Witnesses placed her on a forest trail and her white Toyota RAV4 in the forest reserve parking lot between 8 a.m. and noon Wednesday. Police recovered her vehicle in the parking lot with her cellphone and wallet inside, and her key hidden under the driver’s side front tire. A widespread search began at 10 a.m. Thursday, drawing fire crews, the department’s Air One helicopter, police officers with K9s, Haleakala National Park Service rangers, state forestry workers and dozens of volunteers.
The Fire Department announced it was suspending its search as of 11:40 a.m. Sunday. Assistant Chief Val Martin said the department normally assists police for 72 hours in missing person cases and would help with future searching if new information comes up.
“As of today, both we and fire are no longer actively looking in that area unless we receive new information,” police spokesman Lt. Gregg Okamoto said Sunday. “We will still (be) actively following up with any and all leads.”
On Sunday evening, Amanda Eller’s mother Julia, father John and sister Alicia held a news conference with Konkol, Scott and spokeswoman Sarah Haynes. Brother Chris arrives today. Haynes emphasized that the family does not see Konkol as a suspect.
“We are not even remotely concerned about Ben’s involvement in this situation,” Haynes said Sunday evening. “There’s two reasons — I’ll just state them right ahead of time so we don’t have to go there. Number one, he’s a kind, gentle soul whom she adored. Number two, Ben could not possibly have logistically brought her car in during those hours, and we are very confident that that car could not get there before 7 a.m. because there is a steel gate locked.”
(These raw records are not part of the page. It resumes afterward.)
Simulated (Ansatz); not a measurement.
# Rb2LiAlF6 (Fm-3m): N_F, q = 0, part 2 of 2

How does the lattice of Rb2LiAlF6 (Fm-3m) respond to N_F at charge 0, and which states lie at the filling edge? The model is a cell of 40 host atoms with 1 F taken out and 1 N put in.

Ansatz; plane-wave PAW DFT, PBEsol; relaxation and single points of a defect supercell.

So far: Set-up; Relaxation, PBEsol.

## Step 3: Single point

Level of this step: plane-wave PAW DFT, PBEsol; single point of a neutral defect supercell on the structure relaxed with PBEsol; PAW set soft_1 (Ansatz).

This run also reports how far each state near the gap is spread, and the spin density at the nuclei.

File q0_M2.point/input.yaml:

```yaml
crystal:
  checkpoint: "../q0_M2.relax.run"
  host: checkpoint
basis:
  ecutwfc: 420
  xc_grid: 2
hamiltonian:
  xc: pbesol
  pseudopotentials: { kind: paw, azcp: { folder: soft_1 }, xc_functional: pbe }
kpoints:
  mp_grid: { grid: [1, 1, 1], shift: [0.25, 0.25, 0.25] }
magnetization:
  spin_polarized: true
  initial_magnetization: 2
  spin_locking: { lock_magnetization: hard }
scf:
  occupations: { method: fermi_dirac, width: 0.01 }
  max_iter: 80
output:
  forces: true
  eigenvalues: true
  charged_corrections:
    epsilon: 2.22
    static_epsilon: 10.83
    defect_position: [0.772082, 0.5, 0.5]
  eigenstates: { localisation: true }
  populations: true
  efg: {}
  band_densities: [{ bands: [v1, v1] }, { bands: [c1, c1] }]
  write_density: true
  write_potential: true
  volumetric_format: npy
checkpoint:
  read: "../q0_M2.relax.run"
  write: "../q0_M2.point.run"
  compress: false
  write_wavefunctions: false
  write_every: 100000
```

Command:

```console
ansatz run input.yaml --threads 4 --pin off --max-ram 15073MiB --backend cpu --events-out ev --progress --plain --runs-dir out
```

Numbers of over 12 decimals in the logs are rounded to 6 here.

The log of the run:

More than 100 volunteers showed up to aid in the search Sunday, including hunters familiar with the area and recreational rappellers willing to drop into sheer gulches.
Dan Johnson said eight rappellers split into two groups and explored the Waiohiwi gulch and another one nearby. He said the conditions were “sheer, just vertical at some points.”
“But we kind of just walked along the bottom of it after we got down into it,” he explained. “Near the end we saw some footprints after the lower waterfall, but I think that was probably other people searching . . . Other than that, nothing up there. Between there and here just one beer can was the only manmade thing that was up there.”
Julia Eller said she was able to spend 45 minutes in the forest after arriving on Maui on Sunday afternoon. She said it was muddy and rugged with lots of downed trees.
“I spent time calling her and looking where I could under any areas where I could get to that I thought might present a situation where she could’ve slipped off the ledge,” she said. “I’ve asked to be put on a grid (today). I want to be part of the search to find her.”
Scott said volunteers should meet at the base camp set up near the hunting entrance. She suggested that people park at the upper lots and avoid parking along the road to keep it clear for emergency vehicles.
“We will also be doing grid searches down the road, so we need people to be fully aware that there will be people out on this road,” Scott said. “Drive safely, carefully, coming up here and just be aware that we’ll have people out here.”
Scott said today’s plan is to do a “type 1 grid search,” in which searchers are about 10 feet apart and have to keep each other in their line of sight. She said volunteers have combed the trail pretty thoroughly and that now they plan to focus on areas off-trail.
Volunteers should be prepared with good hiking shoes, long pants, rain gear, fully charged cellphones with backup batteries and flashlights just in case, though Haynes said the search normally ends before dark. If volunteers have phones with GPS capabilities, they can also download an app — GPS Tracks on iPhones and US Topo Maps on Android — that will allow organizers to create a map showing what ground has been covered.
Scott said they’re also looking for people to donate or loan out walkie talkies. The base camp is well stocked with water and “we’re doing OK on food,” Scott said. Anyone wanting to bring their dogs should call ahead first. Scott also reminded people to be sure to sign in and out when they arrive and leave so that everyone is accounted for.
The Ellers have posted a $10,000 reward for anyone with information that leads to their daughter’s safe return. Julia Eller said that if someone has taken her, they’re not interested in them — they just want their daughter home safe. But, Haynes said, “if you don’t give us her, we’re going to find you.”